He cannot wave a wand and make a reactionary party much more modern in the space of two years

Sometimes a political storm erupts. From the perspective of the battered leadership the unexpected gales are a force of nature disrupting carefully prepared plans. Yet the causes of a tempest nearly always cast light on a party, as protagonists and victims seek shelter with a fearful anger.

So it is with the row engulfing the Conservative Party over the leadership's approach to grammar schools. On one level the uproar is deranged. As David Cameron pointed out at his press conference yesterday, he declared his opposition to more grammar schools during his leadership contest 18 months ago.

At the Conservatives' annual conference last October I had coffee with their Education spokesman, David Willets, when he cited casually their opposition to grammar schools as one example of a change in substance. He did not do so with a nod and a wink that he was guiding me in the direction of a political explosion. He spoke in the past tense, in relation to an issue that had been settled.

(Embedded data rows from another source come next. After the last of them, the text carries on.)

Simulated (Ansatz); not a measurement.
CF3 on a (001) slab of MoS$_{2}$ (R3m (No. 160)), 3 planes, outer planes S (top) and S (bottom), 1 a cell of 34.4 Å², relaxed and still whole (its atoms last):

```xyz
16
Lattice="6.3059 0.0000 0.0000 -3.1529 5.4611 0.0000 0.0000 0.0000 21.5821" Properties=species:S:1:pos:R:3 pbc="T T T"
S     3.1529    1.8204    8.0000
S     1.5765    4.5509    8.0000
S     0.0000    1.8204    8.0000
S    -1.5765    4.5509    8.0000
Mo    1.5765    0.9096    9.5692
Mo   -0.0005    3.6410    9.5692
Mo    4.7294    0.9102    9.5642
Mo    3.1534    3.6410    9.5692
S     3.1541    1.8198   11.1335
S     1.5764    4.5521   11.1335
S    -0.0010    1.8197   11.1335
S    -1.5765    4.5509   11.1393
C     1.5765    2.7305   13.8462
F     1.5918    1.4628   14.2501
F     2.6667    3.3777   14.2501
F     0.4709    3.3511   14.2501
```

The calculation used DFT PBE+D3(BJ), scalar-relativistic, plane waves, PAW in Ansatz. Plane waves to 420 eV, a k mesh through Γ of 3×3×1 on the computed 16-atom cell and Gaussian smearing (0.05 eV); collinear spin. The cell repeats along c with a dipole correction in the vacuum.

So how to explain the past few days of Tory rage? First, it is worth stressing that what Willets attempted to do last week was right for his party in substance and clever in terms of positioning. The only new element in his speech was the context, support for city academies in the post-Blair era. I disagree with Willets' proposals to introduce an even looser regulatory framework (they will make matters worse for the poor), but for the Conservatives it is precisely where they should be: "Look at us, more Blairite than Blair, and what a shame Gordon Brown's Labour party is not with us." It is the neat sequel to the party's tactically astute support for Blair's Schools Bill.

Equally important, Willets' critical observations about grammar schools were based on the evidence. Those pampered schools are not beacons of social mobility, but a means of getting a private education for wealthy parents paid for by the state, leaving the other nearby state schools with a poorer intake.

As the modernising Conservative MP John Bercow told me yesterday, "the idea that such schools are socially inclusive is for the birds. The proportion from poor backgrounds is very small and I fear that Conservatives have a contrary view based on their own experience, which is decades out of date".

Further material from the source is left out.